The six prototypes of kerogen (see Figure 1) represent three types. Kerogen type I-A represents an immature macromolecule with mostly plain aliphatic bonding and minimal contributions from cyclic aliphatic and aromatic units. Types II-A, II-B, II-C, and II-D are at a range of maturity levels with increasing degrees of non-aliphatic bonding and polarity to act as anchor points. Type III-A is immature kerogen with a substantial number of aromatic units and high oxygen content. These four type II molecule representations are excellent models for exploring the relationship between kerogen maturity and adsorption capacity. Ungerer et al. [39] proposed that the structures are constructed in such a way that each has a direct relationship to ease, by which they break carbon-carbon bonds and thereby decompose to form hydrocarbons. The macroscopic physical properties of these structures were found to be in a reasonable agreement with their experimental analyses. The principal steering tool is the driving force induced by insertion of heteroatoms to introduce polarity and the introduction of unsaturated units. Variations in the carbon, hydrogen, and oxygen ratios along the bonding types control several chemical and physical properties. In this research, the methane adsorption capacity in particular was investigated. The objective was to further explore the relationship between kerogen’s thermal maturity and its adsorption capacity. The four structures of type II kerogen were utilized in the present research.
Kerogen II-A is immature organic matter with 252 carbon atoms, and its chemical composition is C252H294O24N6S3. It has two polycyclic saturated structures. The oxygen atoms are associated with ether, carbonyl, hydroxyl, and carboxylic groups in ratios of 9:7:4:2 respectively. Three of the nitrogen atoms are present in thiophenic rings and one in a pyridinic ring. The sulfur is present in two thiophenic rings and one sulfide bridge. The fraction of carbon atoms in aromatic sub-structures is 41%.
Kerogen II-B has a composition of C234H263O14N5S2 with 45% of its carbon atoms being part of an aromatic system. More oxygen atoms form single bonds with carbon than double bonds compared to type II-A. Nitrogen and sulfur are associated with thiophenic and pyridinic rings.
Kerogen II-C is taken to represent a more mature unit. Its composition is C242H219O13N5S2. It is very similar to type II-B, but with less alkyl chains to achieve higher maturity level. That is reflected by the percentage of aromatic carbon, which is 58%. Similarly, kerogen II-D is the most mature kerogen type with a composition of C175H102O9N4S2, and 79% as the percentage of aromatic carbon.

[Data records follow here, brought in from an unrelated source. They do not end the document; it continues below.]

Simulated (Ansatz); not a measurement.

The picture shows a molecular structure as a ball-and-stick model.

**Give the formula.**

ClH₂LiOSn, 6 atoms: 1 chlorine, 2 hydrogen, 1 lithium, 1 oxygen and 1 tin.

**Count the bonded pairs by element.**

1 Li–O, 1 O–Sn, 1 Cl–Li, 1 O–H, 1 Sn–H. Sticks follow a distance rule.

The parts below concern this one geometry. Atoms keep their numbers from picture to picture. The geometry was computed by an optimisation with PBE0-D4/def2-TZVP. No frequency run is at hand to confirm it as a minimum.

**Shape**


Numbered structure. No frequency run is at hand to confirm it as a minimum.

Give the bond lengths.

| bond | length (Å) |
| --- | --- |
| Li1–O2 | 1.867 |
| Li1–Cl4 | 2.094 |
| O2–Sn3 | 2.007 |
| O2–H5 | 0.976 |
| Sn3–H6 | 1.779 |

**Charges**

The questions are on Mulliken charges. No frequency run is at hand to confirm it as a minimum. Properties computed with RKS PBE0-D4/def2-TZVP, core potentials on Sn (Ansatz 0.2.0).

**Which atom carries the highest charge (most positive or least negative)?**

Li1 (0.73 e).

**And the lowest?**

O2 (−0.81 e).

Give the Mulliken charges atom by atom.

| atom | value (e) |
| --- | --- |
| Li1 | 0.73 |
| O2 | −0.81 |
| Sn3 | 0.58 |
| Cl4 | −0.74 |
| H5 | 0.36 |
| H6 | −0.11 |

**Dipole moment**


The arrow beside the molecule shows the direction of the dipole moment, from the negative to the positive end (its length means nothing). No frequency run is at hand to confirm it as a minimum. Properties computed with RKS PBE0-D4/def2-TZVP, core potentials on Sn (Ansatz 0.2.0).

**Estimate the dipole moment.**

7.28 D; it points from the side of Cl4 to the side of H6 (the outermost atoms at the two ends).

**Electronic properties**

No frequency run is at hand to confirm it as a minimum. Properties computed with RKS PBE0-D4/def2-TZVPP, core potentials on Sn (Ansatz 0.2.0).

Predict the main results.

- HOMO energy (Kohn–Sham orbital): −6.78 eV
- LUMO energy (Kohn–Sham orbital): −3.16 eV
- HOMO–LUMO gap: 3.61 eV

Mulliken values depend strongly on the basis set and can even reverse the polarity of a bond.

4. Building the Kerogen Model Using MD Simulation

Kerogens are present in nature as nanoporous structures rather than separated macromolecules. The transformation of the macromolecules in Figure 1 to nanoporous constituents was achieved through molecular modeling. A polymer-compatible forcefield PCFF+ was used to define the atomic force types and charges. Five to seven kerogen macromolecules of each type were placed in a low-density cell (i.e., a density value of ~0.1 g/cm3 was used as constrained to create the initial cell). The initial configuration of the system at low density was followed to avoid any instability issues. Temperature and pressure variables were assigned at 350 K and 20 MPa, respectively (i.e., typical reservoir conditions). Then, successive molecular dynamics stages of initialization using three-dimensional periodic boundary, 9.5 cutoff distance and 2.0 skin (isochoric-isothermal NVT and isobaric-isothermal NPT) were performed on the initial cell using LAMMPS, following a systematic temperature reduction to the assigned level (i.e., NVT for 250 ps, two NPT stages for 200 ps followed by two other NPT stages for 400 ps). This annealing approach ensured system stability during convergence [40,41]. The protocol followed in the creation of the nanostructures is given in Figure 2. Four different nanoporous structures corresponding to types II-A, II-B, II-C, and II-D were generated with densities ranging from 1.05 to 1.25 g/cm3. An example of the building process is given in Figure 3.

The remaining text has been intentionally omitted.